It is clear that Paul Durand has wide and enthusiastic support throughout the community, and for good reason. He has stabilized the district’s finances, (miraculously engineering passage of a funding referendum in a deeply divided community), finally gotten a handle on proper maintenance and upkeep of the district’s buildings, and creatively collaborated with other agencies and institutions to share resources and meet common goals.
Not a single word was said against him or his work, not even, strangely enough, by the board members who seem eager to be rid of him. Thankfully, board member Greg Fellman was candid enough to point out that the school board had not had any substantive discussion of Durand’s leadership of the district or plans for the future with or without him. Apparently the usual practice of sharing evaluation forms filled out by various board members, and district administrators and employees was short-circuited by board chair Stacy Mounce Arnold, who shredded them, handing out in their place a summary and tabulation of aggregate scoring.

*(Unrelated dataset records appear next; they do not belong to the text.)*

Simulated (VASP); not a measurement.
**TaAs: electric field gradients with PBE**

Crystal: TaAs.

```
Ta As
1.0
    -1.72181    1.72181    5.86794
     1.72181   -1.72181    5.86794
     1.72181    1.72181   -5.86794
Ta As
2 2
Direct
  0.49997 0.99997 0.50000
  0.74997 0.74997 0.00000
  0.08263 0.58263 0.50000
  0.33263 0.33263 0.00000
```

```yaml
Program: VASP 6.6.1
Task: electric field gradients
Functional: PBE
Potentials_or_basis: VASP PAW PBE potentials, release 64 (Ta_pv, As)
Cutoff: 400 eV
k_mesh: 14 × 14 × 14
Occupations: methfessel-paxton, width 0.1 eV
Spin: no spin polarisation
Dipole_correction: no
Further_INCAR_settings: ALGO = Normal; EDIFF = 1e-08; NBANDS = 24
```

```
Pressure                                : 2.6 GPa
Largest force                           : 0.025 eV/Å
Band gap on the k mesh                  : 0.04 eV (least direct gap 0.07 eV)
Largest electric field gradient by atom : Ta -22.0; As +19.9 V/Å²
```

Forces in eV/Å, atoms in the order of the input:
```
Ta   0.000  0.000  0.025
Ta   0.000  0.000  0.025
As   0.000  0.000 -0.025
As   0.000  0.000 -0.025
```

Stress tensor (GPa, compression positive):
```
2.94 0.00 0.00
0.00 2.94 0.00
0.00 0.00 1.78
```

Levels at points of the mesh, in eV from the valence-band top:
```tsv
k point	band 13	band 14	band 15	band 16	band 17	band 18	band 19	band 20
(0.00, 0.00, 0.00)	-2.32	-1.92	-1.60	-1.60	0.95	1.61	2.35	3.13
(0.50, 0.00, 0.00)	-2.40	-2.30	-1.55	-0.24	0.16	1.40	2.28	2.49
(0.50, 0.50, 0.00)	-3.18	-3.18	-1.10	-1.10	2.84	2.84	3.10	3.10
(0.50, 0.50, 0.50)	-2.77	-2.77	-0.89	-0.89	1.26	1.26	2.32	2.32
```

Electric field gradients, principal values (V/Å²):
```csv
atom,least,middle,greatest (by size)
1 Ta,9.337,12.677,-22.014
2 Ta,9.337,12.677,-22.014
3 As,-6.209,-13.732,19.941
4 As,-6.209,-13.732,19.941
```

This seems strange, to say the least. It is no secret that the teacher’s union, or at least some of its most powerful elements, dislike Durand with a fevered intensity. This would generate concern, except that there is no superintendent that they have had the slightest affection for over the years, including some who were downright lax in dealing with the WEA. In any case, the superintendent is an executive and manager who represents, foremost, the community and taxpayers. His relationship with the union is bound to be adversarial at times, hardly lovey-dovey. To get rid of your superintendent because the union doesn’t like him is, essentially, to hand over his authority to the union, which might as well then select one of its own choosing.
It is clear that the overwhelming sentiment of the community is to retain Paul Durand as superintendent of schools, to guide the district though the next few difficult years. If the board decides not to, we deserve to hear a solid rationale for its action.
J.E.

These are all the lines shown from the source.